ViPEr HiSS Overview

Motivation

Data sizes for modern applications are in the hundreds of gigabytes and are rapidly approaching terabyte levels. Popular examples of such applications include multimedia-on-demand, digital libraries, data mining, and digital special effects. In addition, many of these applications have real time or continuity constraints. Even in those that do not, overall throughput is an important metric. Due to these trends, system performance has become critically dependent on the performance of its storage system.

Tertiary storage offers the potential of cheap storage media. One tradeoff is higher latency. Amortizing such latency in a storage hierarchy presents an intrinsic challenge; there are interdependencies between important design choices of a storage hierarchy.

Our work is directed at the design and optimization of resource management algorithms at all levels of the storage hierarchy, particularly with respect to multimedia applications.

Goals

The goal of this research tool is to provide a framework for performance evaluation of storage hierarchies. The focus of this research is storage and retrieval of data objects residing in secondary and tertiary layers of a storage hierarchy. Our tool is a work in progress involving cutting edge research concepts.

Our tool provides interfaces for easy construction and performance evaluation of hierarchical storage systems. Not only for simple reading and writing, our tool allows for the specification of data layouts across one or multiple storage devices.

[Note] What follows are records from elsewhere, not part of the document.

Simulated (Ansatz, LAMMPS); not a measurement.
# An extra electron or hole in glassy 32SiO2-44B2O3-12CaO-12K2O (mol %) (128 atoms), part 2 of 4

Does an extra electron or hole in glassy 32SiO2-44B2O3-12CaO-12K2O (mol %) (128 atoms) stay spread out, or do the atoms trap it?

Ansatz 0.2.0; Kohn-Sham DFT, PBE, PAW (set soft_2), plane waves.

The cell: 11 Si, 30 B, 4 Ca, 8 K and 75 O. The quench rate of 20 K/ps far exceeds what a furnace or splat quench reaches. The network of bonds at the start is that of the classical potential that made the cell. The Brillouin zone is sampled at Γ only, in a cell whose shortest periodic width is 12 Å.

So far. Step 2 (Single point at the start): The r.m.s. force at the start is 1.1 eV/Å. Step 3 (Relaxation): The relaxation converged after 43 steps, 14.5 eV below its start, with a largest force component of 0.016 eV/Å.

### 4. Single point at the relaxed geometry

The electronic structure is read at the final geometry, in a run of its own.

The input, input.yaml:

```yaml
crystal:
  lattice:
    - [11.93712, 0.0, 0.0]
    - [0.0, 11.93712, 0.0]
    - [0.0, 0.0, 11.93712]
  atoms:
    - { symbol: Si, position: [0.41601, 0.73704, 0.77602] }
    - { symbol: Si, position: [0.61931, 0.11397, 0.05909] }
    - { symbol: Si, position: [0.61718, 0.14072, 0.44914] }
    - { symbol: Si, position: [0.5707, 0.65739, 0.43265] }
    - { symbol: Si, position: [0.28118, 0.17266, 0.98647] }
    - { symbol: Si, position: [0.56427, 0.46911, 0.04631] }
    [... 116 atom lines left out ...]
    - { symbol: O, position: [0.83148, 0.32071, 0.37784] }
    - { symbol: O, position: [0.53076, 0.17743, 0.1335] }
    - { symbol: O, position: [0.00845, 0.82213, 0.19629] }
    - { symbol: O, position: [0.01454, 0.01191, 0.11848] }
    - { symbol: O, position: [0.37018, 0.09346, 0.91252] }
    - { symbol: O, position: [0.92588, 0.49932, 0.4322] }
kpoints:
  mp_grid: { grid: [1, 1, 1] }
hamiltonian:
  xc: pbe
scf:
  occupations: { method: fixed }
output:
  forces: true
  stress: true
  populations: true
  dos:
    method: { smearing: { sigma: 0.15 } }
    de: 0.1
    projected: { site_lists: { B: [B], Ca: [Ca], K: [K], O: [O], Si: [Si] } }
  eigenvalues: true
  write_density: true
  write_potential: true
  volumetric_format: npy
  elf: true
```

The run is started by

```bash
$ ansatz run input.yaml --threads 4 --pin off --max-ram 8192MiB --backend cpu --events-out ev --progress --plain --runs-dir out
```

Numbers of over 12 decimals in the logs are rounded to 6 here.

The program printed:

Future objects will facilitate organization of multimedia (or any data) objects throughout the entire storage hierarchy, as well as determining which service guarantees are possible for retrieval of the data.

This project represents a fundamentally important step in a better understanding of hierarchical storage systems. It is this understanding that will lead to next generation systems that can support terabytes of data alongside with real time constraints of modern applications.